In 2010, pundits believed New York City was poised to become the next Silicon Valley.
“For years, California’s Bay Area has been home to tech powerhouses such as Apple and Google and the most successful internet startups: YouTube, Wikipedia, Facebook, Twitter,” explained one CNN article at the time. “But now, New York is turning up the heat on its West Coast competition with some successful startups of its own: think Tumblr, the blogging platform; Foursquare, the mobile social-networking game; and Gilt Groupe, an online store for discounted designer clothes.”

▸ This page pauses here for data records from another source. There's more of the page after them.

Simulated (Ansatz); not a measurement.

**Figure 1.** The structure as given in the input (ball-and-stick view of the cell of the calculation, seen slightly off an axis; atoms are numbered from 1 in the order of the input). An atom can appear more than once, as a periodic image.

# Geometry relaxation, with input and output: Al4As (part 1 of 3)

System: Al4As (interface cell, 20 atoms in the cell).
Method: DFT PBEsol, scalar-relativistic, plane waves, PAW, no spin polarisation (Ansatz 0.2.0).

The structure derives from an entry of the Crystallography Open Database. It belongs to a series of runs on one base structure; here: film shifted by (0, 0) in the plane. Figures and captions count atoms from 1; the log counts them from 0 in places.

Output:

I had just been assigned to cover New York City startups for Mashable (which at the time was a tech blog), and the excitement was palpable. Launch parties–complete with the stereotypical kegs, ping pong tables, and astroturf carpet–were everywhere. Incubators like TechStars, Gramercy Labs Collective, and Prehype had set up shop, and a stable of what were, at the time, tech-focused coworking spaces like WeWork and General Assembly had opened their doors. The NY Tech Meetup was drawing a thousand people each month to watch demos from new companies. And Mayor Michael Bloomberg had just told entrepreneurs of New York City, “This is where it’s happening.”
All that was missing from New York City’s tech scene, it seemed in many people’s eyes, was a big, world-changing company. “In Silicon Valley, when an Apple or a Google happens, it inspires tons of people to not just be entrepreneurs or founders of start-ups,” Meetup CEO Scott Heiferman, whose company is based in New York, told New York Magazine in 2010. “It encourages people to just work in the industry because they know if you’re an engineer for a company that does really well, then you do well. New York does not have its great success stories that become the stuff of legend and lore and myth.” It wasn’t just about role models. Companies like Google and Facebook have also helped shape Silicon Valley, in part, by creating a steady stream of extremely wealthy, entrepreneurial-minded employees who eventually become angel investors to new companies.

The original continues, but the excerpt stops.